Something skeptical in the air. I review the jotted Rorem anecdotes, the quotables and all, look a little pointless: a drunk in Trieste “who mistook his wife’s canary for a lemon and put it in the squeezer.” Or, of Rorem’s ancestry:
Rørhjem was our original name. In Norwegian it means “mixed home,” but was shortened, as they all were, by immigration authorities—oh, a hundred years ago. Rorem in Latin means “dew.” Et rorem misericordiae tuae perennem infundas (and shed upon them the dew of your mercy).
Rorem saying (like Ammons’s suggesting that a writer ought keep himself “a little stupid”): “To a creator, knowledge is unnecessary, sometimes even harmful.” (I know nothing about Rorem’s music. I read the diaries for the gossip (slight), and out of a fine mesmerism with Rorem’s bluntness: he is a character who fascinates, self-bundled. And, reluctantly, latterly, for the writing itself—is it, too, a “(cruel) manipulating”? It flies, though. Here’s Rorem against the phenomenon of Pierre Boulez (c. 1954, when the twelve-tone system is a-loose like a wild cat, seriality with its destruction of anything beyond the present moment de rigueur, sentiment and emotion suspect, and all that rather anathema to Rorem):
Boulez has hypnotized Europe à la Hitler: even those who’ve never met him fear his charm. The force of a dictator (as of a saint) lies in the absence of personal libido; not caring, he can focus equally on everyone. Such a one in power is rare. So if Boulez (like McCarthy) were assassinated, a vanishing chaos would result, fertilizing the road of a genius whose ideas might be in absolute reverse. I can only say what I know, compose what I feel. Like everyone born in the twenties I have just discovered that today is yesterday’s tomorrow and the velocity of living has quadrupled, hurling us—as invisible as cold cream—toward a death we thought would never come. Why keep a journal? It never records anything more stimulating than that in Venice one says: “Oh, but you should see the pissotières of Toulon,” and once in Toulon you wish you were back in Venice to die like Wagner and Diaghilev and George Sand and Thomas Mann and the wings of the dove.

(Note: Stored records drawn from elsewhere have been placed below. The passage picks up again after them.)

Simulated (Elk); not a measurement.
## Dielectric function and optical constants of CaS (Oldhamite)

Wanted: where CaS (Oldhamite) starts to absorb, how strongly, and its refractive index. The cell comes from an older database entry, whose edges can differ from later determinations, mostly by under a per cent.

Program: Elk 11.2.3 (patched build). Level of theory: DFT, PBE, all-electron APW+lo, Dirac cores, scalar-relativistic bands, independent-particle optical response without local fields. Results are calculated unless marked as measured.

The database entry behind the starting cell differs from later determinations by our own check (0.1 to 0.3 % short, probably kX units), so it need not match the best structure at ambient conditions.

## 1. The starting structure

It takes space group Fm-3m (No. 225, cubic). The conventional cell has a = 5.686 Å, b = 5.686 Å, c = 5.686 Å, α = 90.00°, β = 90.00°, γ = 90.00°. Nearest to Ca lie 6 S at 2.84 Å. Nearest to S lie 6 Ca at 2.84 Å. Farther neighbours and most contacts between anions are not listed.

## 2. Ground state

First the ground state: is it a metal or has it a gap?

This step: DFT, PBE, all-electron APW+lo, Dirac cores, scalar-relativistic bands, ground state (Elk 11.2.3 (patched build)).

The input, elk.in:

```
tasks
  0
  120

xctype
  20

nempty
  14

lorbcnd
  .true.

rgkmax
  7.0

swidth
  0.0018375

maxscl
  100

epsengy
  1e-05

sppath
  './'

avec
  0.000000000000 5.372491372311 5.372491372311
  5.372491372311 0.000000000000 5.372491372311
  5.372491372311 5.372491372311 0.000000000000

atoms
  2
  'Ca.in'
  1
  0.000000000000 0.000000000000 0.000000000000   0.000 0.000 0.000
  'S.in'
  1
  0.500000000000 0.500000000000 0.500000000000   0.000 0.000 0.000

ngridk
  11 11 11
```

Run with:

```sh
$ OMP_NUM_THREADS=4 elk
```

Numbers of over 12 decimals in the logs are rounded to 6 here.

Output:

Flying. The perfect brashery of “invisible as cold cream.” The way Boulez comes off a perfect replica of “the-artist-with-the-solution” (Alex Ross points to the animosity Boulez reserved for fellow composers who refused to follow him “on the high modern road.” Sounds like any number of self-convinced and -righteous contemporaries in the imaginary trenches of les poésies d’Amérique du nord, hein? The Stalinists of le détroit, meaning the narrows.)

Is Rorem’s diary “pertinent” to “The Everyday”? (Everything is pertinent to the everyday.) Rorem: “A diary has impact only through the accumulation of unlimited observations (of which many are obsessive and recurring), never through the development of themes (for then it would no longer be a diary). Works of art must have a plan; beginnings and ends. A diary necessarily has no form beyond the accidental one of improvisation; hence, though it cannot be a work of art (improvisation precludes this), perhaps it can be a masterpiece.” À bas l’art, vive les chefs-d’oeuvres. Which, considering the ninny pulchritudes of the masses with sweat-shop ideas of art, one’d emblazon to one’s niggardly brow, if he cared enough to do so, and so countenance displeasure.



“The Everyday” is not a diary, it is a texture of one’s dailiness. I keep considering the possibility of allowing other formal eruptions—the long-winded couplet, the poignant-weighted stepping down line of Williams—and the immediate consensus is always no, there’s limit’d (dual) rhythm to dailiness. Then again, devouring time is capable of gulps and nibbles and finer mastications—a gamut of gustatory style, or, Roman feast-like, recurrent refreshing vomitorium purges—Time relenting its grip—re-sequencing, rehashing. Surely the everyday ought mimic the sensory regimes Time instills (is capable of instilling). (Why is this note here, and not embedded with the soldiery of “The Everyday”?)